Skip to content
New issue

Have a question about this project? Sign up for a free GitHub account to open an issue and contact its maintainers and the community.

By clicking “Sign up for GitHub”, you agree to our terms of service and privacy statement. We’ll occasionally send you account related emails.

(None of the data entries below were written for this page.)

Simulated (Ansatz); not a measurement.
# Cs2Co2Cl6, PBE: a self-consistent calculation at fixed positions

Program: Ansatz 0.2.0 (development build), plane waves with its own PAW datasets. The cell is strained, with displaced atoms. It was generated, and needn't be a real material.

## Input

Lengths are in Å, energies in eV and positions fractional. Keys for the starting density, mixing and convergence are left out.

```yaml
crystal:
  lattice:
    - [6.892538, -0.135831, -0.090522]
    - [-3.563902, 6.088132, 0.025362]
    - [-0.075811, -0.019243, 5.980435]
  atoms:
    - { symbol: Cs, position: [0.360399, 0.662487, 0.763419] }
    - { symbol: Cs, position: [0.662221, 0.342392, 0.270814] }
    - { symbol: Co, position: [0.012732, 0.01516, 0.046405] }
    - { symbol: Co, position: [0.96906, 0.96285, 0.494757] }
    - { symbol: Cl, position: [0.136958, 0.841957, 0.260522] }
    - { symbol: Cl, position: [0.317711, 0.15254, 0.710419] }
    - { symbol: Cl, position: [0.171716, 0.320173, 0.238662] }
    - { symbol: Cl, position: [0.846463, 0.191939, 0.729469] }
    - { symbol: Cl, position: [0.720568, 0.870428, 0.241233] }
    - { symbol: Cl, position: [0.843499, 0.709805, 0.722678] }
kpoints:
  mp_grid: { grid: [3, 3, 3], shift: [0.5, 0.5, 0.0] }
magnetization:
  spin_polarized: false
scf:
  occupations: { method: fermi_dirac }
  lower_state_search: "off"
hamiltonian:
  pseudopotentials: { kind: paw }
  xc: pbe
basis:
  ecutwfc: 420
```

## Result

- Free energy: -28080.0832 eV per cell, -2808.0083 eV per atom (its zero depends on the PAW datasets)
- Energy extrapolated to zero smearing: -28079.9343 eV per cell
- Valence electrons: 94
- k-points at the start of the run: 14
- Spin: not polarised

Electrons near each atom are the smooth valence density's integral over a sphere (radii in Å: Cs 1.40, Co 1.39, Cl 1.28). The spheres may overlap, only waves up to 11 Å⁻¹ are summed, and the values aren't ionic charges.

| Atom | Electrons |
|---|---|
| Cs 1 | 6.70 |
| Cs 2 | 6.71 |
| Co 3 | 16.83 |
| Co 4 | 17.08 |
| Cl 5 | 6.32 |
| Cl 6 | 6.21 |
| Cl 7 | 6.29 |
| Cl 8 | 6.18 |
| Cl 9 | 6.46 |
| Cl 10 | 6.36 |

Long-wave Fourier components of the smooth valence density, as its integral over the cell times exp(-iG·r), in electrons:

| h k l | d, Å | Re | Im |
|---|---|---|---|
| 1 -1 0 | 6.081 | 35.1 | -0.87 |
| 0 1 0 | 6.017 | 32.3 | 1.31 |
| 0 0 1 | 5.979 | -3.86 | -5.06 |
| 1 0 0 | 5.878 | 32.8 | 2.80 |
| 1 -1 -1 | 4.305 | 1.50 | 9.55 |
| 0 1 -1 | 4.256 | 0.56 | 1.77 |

Already on GitHub? Sign in to your account

Hang on shutdown #541

Open
hmel opened this issue Mar 10, 2021 · 13 comments
Open

Hang on shutdown #541

hmel opened this issue Mar 10, 2021 · 13 comments
Assignees
Labels
Milestone

Comments

@hmel
Copy link

hmel commented Mar 10, 2021

Compiled libbitcoin 3.6 against boost 1.75.
Starting from a freshly initialized directory I let bs run for a couple of days without problems. After that I did a Ctrl-C to shut it down. At that point waiting more than 2 hours for the server to shutdown but nothing happens. Attached is the backtrace for the process.
gdb.txt

@evoskuil
Copy link
Member

It appears that the server's zeromq worker thread did not terminate. What version of zeromq did you build against?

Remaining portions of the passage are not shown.